Why do people choose them? Because they’re predictable. Large-cap funds don’t shoot for the moon. They aim for steady growth. Over the last 10 years, the average large-cap fund returned about 12% annually. Not the highest, but with less volatility than other types.

If you’re new to investing, or you’re saving for something like retirement in 15+ years, large-cap funds are your anchor. They won’t make you rich overnight, but they won’t wipe out your savings either.

Mid-Cap Funds: The Growth Engines

Mid-cap funds focus on companies ranked between 101 and 250 in market value. These are the companies that have outgrown startups but haven’t yet become industry giants. Think of companies like Polaris, Astral, or Eicher Motors-solid businesses with room to grow.

Here’s the trade-off: mid-cap funds can deliver higher returns than large-cap funds. Over the past decade, the average mid-cap fund returned nearly 16% annually. But that comes with more risk. These companies are more sensitive to interest rates, supply chain issues, or changes in consumer demand.

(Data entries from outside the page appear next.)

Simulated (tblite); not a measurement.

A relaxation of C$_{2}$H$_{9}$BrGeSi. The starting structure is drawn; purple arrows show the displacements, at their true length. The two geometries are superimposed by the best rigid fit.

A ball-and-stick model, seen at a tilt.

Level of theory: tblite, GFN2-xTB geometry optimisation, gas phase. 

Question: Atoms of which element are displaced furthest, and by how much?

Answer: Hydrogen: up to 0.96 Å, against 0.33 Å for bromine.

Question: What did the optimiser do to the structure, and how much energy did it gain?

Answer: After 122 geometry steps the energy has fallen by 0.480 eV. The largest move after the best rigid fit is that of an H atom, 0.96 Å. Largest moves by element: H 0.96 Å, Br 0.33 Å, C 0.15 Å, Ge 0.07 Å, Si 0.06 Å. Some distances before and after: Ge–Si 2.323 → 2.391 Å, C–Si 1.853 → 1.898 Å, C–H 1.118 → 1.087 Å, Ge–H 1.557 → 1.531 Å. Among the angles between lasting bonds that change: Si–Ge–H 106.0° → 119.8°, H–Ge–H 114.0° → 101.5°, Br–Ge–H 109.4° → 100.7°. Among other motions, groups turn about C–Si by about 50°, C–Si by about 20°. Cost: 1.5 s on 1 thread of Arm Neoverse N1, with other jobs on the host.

If you’re in your 30s or 40s and can handle some ups and downs, mid-cap funds can be a powerful part of your portfolio. They’re not for panic-sellers. If the market drops 10% and you pull out, you’ll miss the rebound. These funds need time-usually 5 to 7 years-to show their full potential.

A young investor examines a mutual fund factsheet while a SEBI shield blocks misleading labels.

Thematic Funds: Betting on Trends

Thematic funds don’t care about company size. They care about ideas. They invest in companies tied to a single theme-like electric vehicles, renewable energy, digital payments, or healthcare innovation.

For example, a fund focused on electric vehicles might hold shares in Tata Motors, Exide Industries, Amara Raja Batteries, and even software firms building EV charging apps. It’s not about market cap. It’s about the trend.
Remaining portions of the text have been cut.